The Claimant also appealed two elements of the judgment on quantum as to the determination of the deceased’s life expectancy and the assessment of financial dependency.

The Defendant’s appeal was dismissed as the trial judge had reached a conclusion on causation which was consistent with the evidence presented and was explained to the requisite standard.

The Claimant’s appeal of the decision on life expectancy was allowed. Based on the trial judge’s own logic and its only rational conclusion, the deceased’s life expectancy was reduced due to obesity by 8 years, rather than 9 years. This resulted in a necessary adjustment to the loss multiplier.

Financial Dependency

Of particular importance for personal injury practitioners to note is the judgment on the third issue as to the calculation of the loss of financial dependency. This element of the appeal is addressed at paragraphs 82-153 of the judgment and can be summarised as follows.

The appeal court expressed sympathy with the trial judge who was in an ‘unenviable position’, having not been able to deliver judgment immediately after trial. The judge therefore had to wrestle with written submissions and accompanying case law, which he had not had time to consider before the further hearing which took place following circulation of a draft judgment.

Nevertheless, the appeal court concluded that the approach he had taken to the calculation of financial dependency was unjustified.

The Judge’s Approach

The trial judge concluded that he could not rely upon the approximate figure given by the Claimant as to the benefits she received at the time of her husband’s death. He therefore used the current figure for the benefits of approximately £340 per week which was the figure he had ‘most confidence in’. The judge deducted that figure from the deceased’s weekly earnings of £350 and therefore arrived at a difference of £10 per week and an annual loss of £520. Using the Claimant’s suggested multipliers and interest figures, the judge arrived at a lump sum of £6,357.79 for the loss of financial dependency for the whole period after death up to age 73.

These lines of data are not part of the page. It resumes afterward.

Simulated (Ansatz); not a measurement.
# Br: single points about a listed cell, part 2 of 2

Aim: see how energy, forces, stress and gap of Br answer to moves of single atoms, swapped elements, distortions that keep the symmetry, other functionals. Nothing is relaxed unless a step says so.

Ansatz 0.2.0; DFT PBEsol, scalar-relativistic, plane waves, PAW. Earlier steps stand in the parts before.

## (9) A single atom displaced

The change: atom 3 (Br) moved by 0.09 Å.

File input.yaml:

As such, the judge had departed from the conventional two-thirds / one-third analysis of joint income which had been urged upon the judge by the Claimant on the basis of well-known authorities.

On appeal, the Defendant sought to defend the judge’s approach on the basis that there was a lack of precision about the benefits received and the ‘conventional apportionment’ would only be appropriate where the figures are ascertainable.

The Conventional Approach

However, the appeal court concluded that the departure from the established approach was not justified in this case. The court emphasised that the starting point in fatal accident claims is the Ogden tables and the position of the parties at the time of death. The court held that the approach put forward by the Claimant was ‘conventional and in accordance with high and long-established authority’. The reason for reliance on actuarial and statistical tools is to counterbalance uncertainties by ‘averaging over countless examples from other similar cases’. The tools developed are of such value because the task is difficult and speculative.

In this case, the judge had adopted an approach not suggested by either party and the result was ‘extraordinarily removed’ even from the Defendant’s proposed figures.

The court was clear that departure from the conventional approach can only be justified in exceptional and unusual cases. This was not such a case as the lack of precise evidence of benefit rises was not an exceptional element. If the judge had followed the conventional approach, he would not have had to concern himself with later increases in benefits unless they were outside the ordinary run of circumstances.

The judge was bound to apply the caselaw, and the uncertainty in the evidence was in fact a ‘compelling reason’ to use the established method which accounts for some uncertainty.

Upholding the judgment that there was no loss after age 73, the Claimant’s calculation – starting with two thirds of the joint net annual income – resulted in an award of £67,032.83, over £60,000 more than the first instance judgment sum for this head of loss.